Text+ Newsletter #1

Welcome!

We are pleased to present to you the first Text+ Newsletter. In the future, we will share news from the project up to four times a year in this section. We welcome feedback, questions, or requests, which can be easily sent to us via the Office (office@text-plus.org).

Text+ as an NFDI consortium aims to facilitate the use and preservation of text- and language-based research data. To achieve this goal, offers are being developed and established in collaboration with the community during the project’s runtime. Wherever sensible and possible, we build upon existing work or collaborate with other NFDI consortia. In addition to providing information about specific services and resources, we aim to inform about the current status of our work through instruments like the Newsletter. Lastly, we want to emphasize that Text+ is interested in feedback and community involvement.

Highlights from the Blog

In this section, we present interesting posts from the Text+ Blog. The blog provides comprehensive information about Text+ and, in addition to the website, also presents work in progress or allows for a detailed look at individual topics. All posts are equipped with DOIs and are citable.

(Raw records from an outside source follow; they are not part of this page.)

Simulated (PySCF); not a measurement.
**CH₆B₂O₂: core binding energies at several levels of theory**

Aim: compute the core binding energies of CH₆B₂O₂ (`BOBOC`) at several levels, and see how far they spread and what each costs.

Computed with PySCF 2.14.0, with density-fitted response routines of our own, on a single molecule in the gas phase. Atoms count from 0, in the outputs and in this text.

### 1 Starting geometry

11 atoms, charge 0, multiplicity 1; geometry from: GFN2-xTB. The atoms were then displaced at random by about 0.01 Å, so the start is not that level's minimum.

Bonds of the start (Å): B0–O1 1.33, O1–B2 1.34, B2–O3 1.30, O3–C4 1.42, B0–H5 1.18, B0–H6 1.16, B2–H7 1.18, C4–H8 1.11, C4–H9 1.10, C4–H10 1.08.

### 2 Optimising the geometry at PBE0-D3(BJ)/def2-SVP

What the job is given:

Text+Plus, #05: From abejcejaŕ to źurja: Integration of Lower Sorbian-German dictionaries in the INSERT cooperative project

INSERT, a Text+ cooperative project from the first round, has presented a beautiful and informative blog post about the achieved results after one year of work. With the dedicated cooperative project called INSERT, four of the most important Lower Sorbian-German dictionaries were initially translated into the standard format TEI Lex-0 in 2023, to then be integrated into Text+’s digital infrastructures, especially the federated content search of the NFDI consortium. The project is assigned to the data domain Lexical Resources.

After the successful creation of the mapped data, these were integrated into Text+’s digital infrastructures. For this purpose, suitable metadata were initially created, including the registration of persistent handles. This enabled the resources to be included in the repository of the Saxon Academy of Sciences in Leipzig (SAW), one of the data centers for lexical resources of the NFDI consortium. In the SAW repository, the resources are archived and, to the extent permitted by their licenses, offered for direct download. Thanks to the provision of metadata via the OAI-PMH protocol, they can also be discovered in various aggregators.

To ensure that future updates of the representations of the dictionaries find their way into the infrastructures, a git-based ingest workflow was also developed, with which recorded innovations can be automatically tested and incorporated as dedicated releases into the SAW repository as separate versions.

Another important connection is the import of data into an endpoint provided by SAW for the federated content search in Text+ (Federated Content Search, FCS). For this purpose, core information from the existing TEI Lex-0 XML data was transformed via XSLT and passed to the endpoint. The added value of this import? Through harvesters like the search mask on the Text+ web portal, the four dictionaries are now available as resources, whose contents can be searched with a differentiated query language (Erik Körner et al.: “Federated Content Search for Lexical Resources (LexFCS): Specification”. Zenodo 2023. DOI: 10.5281/zenodo.7986303).

Na zasejwiźenje!

Cite this blog post: Felix Helfer (2024, April 4). Text+Plus, #05: From abejcejaŕ to źurja: Integration of Lower Sorbian-German dictionaries in the INSERT cooperative project. Text+ Blog. Retrieved on April 23, 2024, from https://doi.org/10.58079/w5xm

Partner-Parade #02: The three-cornered hat of the German National Library in the Text+ consortium

The post introduces the triple role of the German National Library (DNB) in the Text+ consortium and its main areas of work. The DNB not only serves as the leading institution for the data domain Collections and one of its eleven certified data and competence centers but also provides, in collaboration with partners, the infrastructure for the Common Authority File (GND). Below is an excerpt from the blog article on the data domain Collections.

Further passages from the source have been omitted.